Nashawaty talked to a lot of people and bundled their revelations into a fast-moving book. But I don’t buy the bright-and-amused tint. Take it off and the making of Caddyshack seems like something to be regretted. It’s too bad the people in charge were fucked up on drugs and ego and thought they could wing it all. It’s too bad everyone failed and too bad that lying and cheating went on so their folly could get made—too bad that a country club’s lawn was blown up, too bad the club’s responsible parties were lied to, too bad a young woman had a Playboy photographer sprung on her, too bad she was threatened with career death because she objected. Going back to the drugs, it’s too bad Doug Kenney blew out his personality on cocaine and then staggered off a cliff while shrooming.

Kenney, the mastermind behind Animal House and National Lampoon, reacted with shame when a press audience gave Caddyshack a tepid reception. All his adult life the clever bad boy had celebrated jizz, tits, wiseassery, and the defiantly scabrous. In return he’d been made rich and powerful, but now he thought his string was finished. He responded like a child who’d been caught. At a press reception the morning after the bad showing: “Yeah, it sucked!! Didn’t everyone think it was terrible?!” Upon shouting this, Kenney “stood up and told everyone in the club to go fuck themselves” and then slumped down and dropped his head on the table. His parents (this is all from Nashawaty) “walked over to their son and hugged him before leading him out of the room.” The rebel’s parents had to lead him away.

Harold Ramis, director of Caddyshack, came through all right. Looking back, he felt his movie was rather like the Marx Brothers, what with high society being disrupted by aggressive high-jinks, Rodney Dangerfield having a motormouth similar to Groucho’s, and Bill Murray horsing around in a deranged primitive-child fashion similar to Harpo’s. Well, all right, I suppose. Caddyshack, like a Marx Brothers movie, does set everything second to the doings of a comedy squad, and in Marx fashion the members of the team are wildly different from one another. On the other hand, Murray talks and Harpo doesn’t, and where are Chico and Zeppo? Chevy Chase might be Zeppo, but not really. Zeppo was always hemmed in and compelled to serve as straight man, whereas the Caddyshack Chase is given potentially funny things to do but is too tired and inert to oblige. Ted Knight would appear to be Margaret Dumont or (to go non-Marx) Edgar Kennedy.

Personally I think the Caddyshack-era Ramis sounds like Hoover from Animal House, Hoover being the smiling and beleaguered straw boss who served as president of Delta Tau. Not knowing that much about directing back then, Ramis presided over a raging mess and acted like he didn’t mind. The parallel raises a French sort of thought. Consider this: Having imagined their ideal community, the creators of Animal House materialized it on the earth’s surface as the Caddyshack shoot. All those dick-proud, turbulent baby boomers set loose in Florida, with Dean Wormer (I mean the studio) far away in Los Angeles. The young bucks in charge were issued with money, personnel, and equipment, and they used it to create a mini-crater of filmmaking; it goes with the giant crater that boomers would make of the Middle East after expanding their reach from movie production to national policy.

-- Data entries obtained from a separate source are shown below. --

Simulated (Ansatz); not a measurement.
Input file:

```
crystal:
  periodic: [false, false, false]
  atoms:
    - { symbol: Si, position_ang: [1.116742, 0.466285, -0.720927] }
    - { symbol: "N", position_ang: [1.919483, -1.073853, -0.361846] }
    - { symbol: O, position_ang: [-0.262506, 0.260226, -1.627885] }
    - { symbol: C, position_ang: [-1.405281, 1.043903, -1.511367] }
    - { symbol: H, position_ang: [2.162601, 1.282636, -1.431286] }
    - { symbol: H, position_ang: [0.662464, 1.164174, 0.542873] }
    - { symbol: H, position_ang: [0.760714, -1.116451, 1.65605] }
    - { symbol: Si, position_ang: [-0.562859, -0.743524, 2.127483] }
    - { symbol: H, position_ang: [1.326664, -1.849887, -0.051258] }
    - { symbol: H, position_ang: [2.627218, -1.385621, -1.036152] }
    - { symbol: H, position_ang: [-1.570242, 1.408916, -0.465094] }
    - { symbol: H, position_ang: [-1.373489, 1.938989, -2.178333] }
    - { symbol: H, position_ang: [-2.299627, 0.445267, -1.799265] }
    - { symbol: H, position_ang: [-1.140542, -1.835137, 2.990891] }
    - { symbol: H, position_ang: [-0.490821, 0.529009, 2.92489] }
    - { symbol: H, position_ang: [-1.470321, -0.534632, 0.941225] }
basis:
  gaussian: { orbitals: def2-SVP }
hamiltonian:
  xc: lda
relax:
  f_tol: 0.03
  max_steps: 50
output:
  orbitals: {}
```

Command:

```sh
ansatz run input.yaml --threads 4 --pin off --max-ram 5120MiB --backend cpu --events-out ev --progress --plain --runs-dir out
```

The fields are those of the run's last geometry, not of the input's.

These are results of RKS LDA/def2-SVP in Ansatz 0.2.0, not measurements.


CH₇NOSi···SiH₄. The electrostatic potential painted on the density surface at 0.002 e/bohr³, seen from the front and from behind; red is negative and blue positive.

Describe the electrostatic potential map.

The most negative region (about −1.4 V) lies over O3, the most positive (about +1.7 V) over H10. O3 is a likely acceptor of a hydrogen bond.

A decent movie could’ve been made; instead there’s this splat, this expanse of dog-doo. It may have streaks that interest bored wannabe smart guys but that’s because much of the population has spent the past 40 years in front of cable TV. Human passions attach like lint to whatever the screen presents, so now Caddyshack has a cult following, like any dumb thing. Yeah, it’s too bad.